Helping Your Tween Set Positive Goals

Tweens become more independent and self-motivated through the process of setting goals for themselves. Learn the six steps to supporting and refining their goal setting.

goals for tweens

Tweens (kids who are 8 to 12 years of age) have many goals imposed upon them, like being kind, listening attentively and working hard. While these are valuable, learning to set goals for themselves enables tweens to develop executive functioning skills, including planning, organizing and strategic reasoning, that are key to becoming self-directed and independent.

1. Help Your Tween Think Broadly

To encourage a full view of their goals, the first step to positive goal-setting is to encourage your tween to brainstorm the various aspects of their lives, such as academics, athletics, friendships, family relationships, pet care, and hobbies. You can support your child’s thought process by encouraging them to step through a typical day and jot down what they do and with whom they interact. Then they can create categories from those actions, with your support.
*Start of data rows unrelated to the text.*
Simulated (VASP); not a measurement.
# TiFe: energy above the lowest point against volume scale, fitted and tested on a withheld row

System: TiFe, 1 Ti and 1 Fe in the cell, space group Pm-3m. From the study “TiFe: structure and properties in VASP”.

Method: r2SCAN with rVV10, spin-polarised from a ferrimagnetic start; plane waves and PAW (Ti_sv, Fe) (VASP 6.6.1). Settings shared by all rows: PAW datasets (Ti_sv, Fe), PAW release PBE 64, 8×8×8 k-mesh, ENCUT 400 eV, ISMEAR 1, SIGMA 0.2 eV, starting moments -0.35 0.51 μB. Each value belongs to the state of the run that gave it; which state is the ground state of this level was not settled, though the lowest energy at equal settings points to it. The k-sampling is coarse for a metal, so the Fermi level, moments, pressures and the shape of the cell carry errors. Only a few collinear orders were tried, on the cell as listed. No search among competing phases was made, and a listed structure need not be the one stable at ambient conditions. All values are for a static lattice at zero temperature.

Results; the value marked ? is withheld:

Finally, have them narrow the list down to the three areas that are most important to them right now. They’ll work to set just one goal in each area. Just keep in mind that we don’t want the goal-setting process to become so overwhelming that they don’t ever want to embark on it again!

2. Let Your Tween Create Their Own Goals

Although you are supporting their brainstorming process, it’s important to let your tween’s goals be self-generated. What’s important to them might be very different than what’s important to you. Although your kiddo might want to save enough money to buy a new squishy for their collection when you were hoping for a goal about reading more fluently, that’s okay! The point of the goal-setting exercise at this age is the process of setting and working toward goals, regardless of the goals themselves (as long as they are prosocial goals, of course).

Rest assured that goal content will naturally shift as they become adolescents and young adults.

3. Word The Goals Positively

We all tend to word goals negatively, such as “Stop yelling at my family members so much.” Our minds respond much better to goals that tell us what to do rather than what to refrain from doing. For instance, “Speak more gently and kindly to my family members” is better.

4. Work Together to Refine the Goals

Now that your tween has a set of draft goals, it’s time to work with them to revise the goals to be optimally attainable:

  • Is each goal specific and measurable? If your tween wants to “get better at baseball,” this vague goal doesn’t give your child much of a target to aim toward. Instead your child might revise the goal to be, “have at least two base hits each game.”
  • Is each goal realistic? The specifics of each goal need to be reasonable for your tween’s current abilities. For this age group, it should also be a goal that can reached without any milestones in between.

Younger tweens tend to shoot for the stars, like my 8-year-old who recently told me that she’s gotten so good at swimming that she thinks she’ll be in the Olympics soon – even though she hasn’t yet passed the Y’s swim test! The challenge is to help your young tween reign in their aspirations without killing their enthusiasm. To my daughter I might say, “It’s great that you have big goals for your swimming. The people in the Olympics practiced and set smaller goals along the way. What’s a goal that’s more within your reach, and that will get you one step closer to being a competitive swimmer?”

On the other hand, older tweens are often beginning to adopt adolescent cynicism and developing a fear of failure, causing them to make their goals too attainable. Your role is to stretch them by asking questions that guide them to challenge themselves, such as, “What would be the next step after you reach this goal? What if you aimed for that right off the bat?”

  • Is there a timeline for each goal? Without a goal date, there’s little motivation to work toward it. As in the previous point, you’ll likely need to guide your child toward a realistic deadline based on their age and what else they have on their plates.

5. Push For a “Why” Behind Each Goal

Naming why a goal matters to us helps us feel significantly more motivated to work toward that goal. While this may be the most difficult part of the goal-setting process with kids (“because” is their go-to answer), it’s also arguably the most important. We’re helping our tweens identify their values and translate those values into action, a skill that will motivate them throughout their lives.

You can help them identify why they want to, say, make more friends or raise $100 for the pet shelter by sharing specific examples from your life. For instance, “I have the goal of running a half marathon this year because it’s important to me to be physically healthy so that I can make the most of each day.”

6. Encourage Them to Check-in, Persevere and Reward Themselves

Last but not certainly not least, be sure to make the goals chart an active document. Check in with your tween every week or two. Encourage them to make amendments to the goals if they haven’t been able to make progress for a good reason (i.e., not due to lack of effort) and to strategize ways to get closer to each goal. If motivation is flagging, remind them that they set these goals themselves and that they wanted each for an important reason.

Perhaps most importantly, encourage your tween to celebrate when they reach each goal in a manner that is meaningful to them, appropriate to the size of the goal, and acceptable to your family values. A tangible pat on the back motivates all of us – especially our tweens who are just learning the goal-setting process.